Monday, December 15, 2014
Scalia: Constitution Doesn’t Prohibit Torture.
I should have known better.
I had always looked upon Supreme Court Justice Antonin Scalia as someone who takes his Catholicism seriously, and therefore someone who would set the standard for the Supreme Court.
After learning of Scalia's recent interview on Swiss National Radio,I've changed my opinion. Contrary to the Catechism of the Catholic Church, which states that torture is a sin under all circumstances, Scalia said,"I don't think it's so clear at all."
"I think it is very facile for people to say 'Oh, torture is terrible,'" he said. "You posit the situation where a person that you know for sure knows the location of a nuclear bomb that has been planted in Los Angeles and will kill millions of people."
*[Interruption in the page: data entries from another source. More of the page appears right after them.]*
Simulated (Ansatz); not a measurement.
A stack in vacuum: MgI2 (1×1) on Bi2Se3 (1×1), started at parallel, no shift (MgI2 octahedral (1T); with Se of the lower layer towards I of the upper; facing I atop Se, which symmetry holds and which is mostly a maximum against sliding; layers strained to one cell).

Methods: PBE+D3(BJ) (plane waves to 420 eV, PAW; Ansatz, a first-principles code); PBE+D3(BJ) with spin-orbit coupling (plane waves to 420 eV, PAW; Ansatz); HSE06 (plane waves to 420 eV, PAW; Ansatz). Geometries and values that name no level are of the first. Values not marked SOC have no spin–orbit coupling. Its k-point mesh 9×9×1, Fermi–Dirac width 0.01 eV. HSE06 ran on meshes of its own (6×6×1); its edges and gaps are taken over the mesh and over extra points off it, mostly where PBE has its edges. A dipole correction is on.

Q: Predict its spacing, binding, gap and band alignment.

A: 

The idea that torturing someone to prevent a nuclear explosion may appeal to others, and while Scalia agrees, he does not believe that information that a carload of terrorists heading to Los Angeles with an atomic bomb would be enough to justify police stopping the car, if the tip came from an anonymous source.
"I want you to say, 'Let the car go. Bye-bye, LA,'" Scalia said.
So, in his view, cops cannot stop a car driven by folks who might blow up LA in a nuclear explosion, if the cops' information comes from an anonymous source, but it's OK to torture the same guys to stop the bomb.
As it turned out, in a 5-4 ruling, the Supreme Court went against Scalia's contention that a car cannot be pulled over because of an anonymous tip. No word from the Supreme Court as to whether the drivers can be tortured.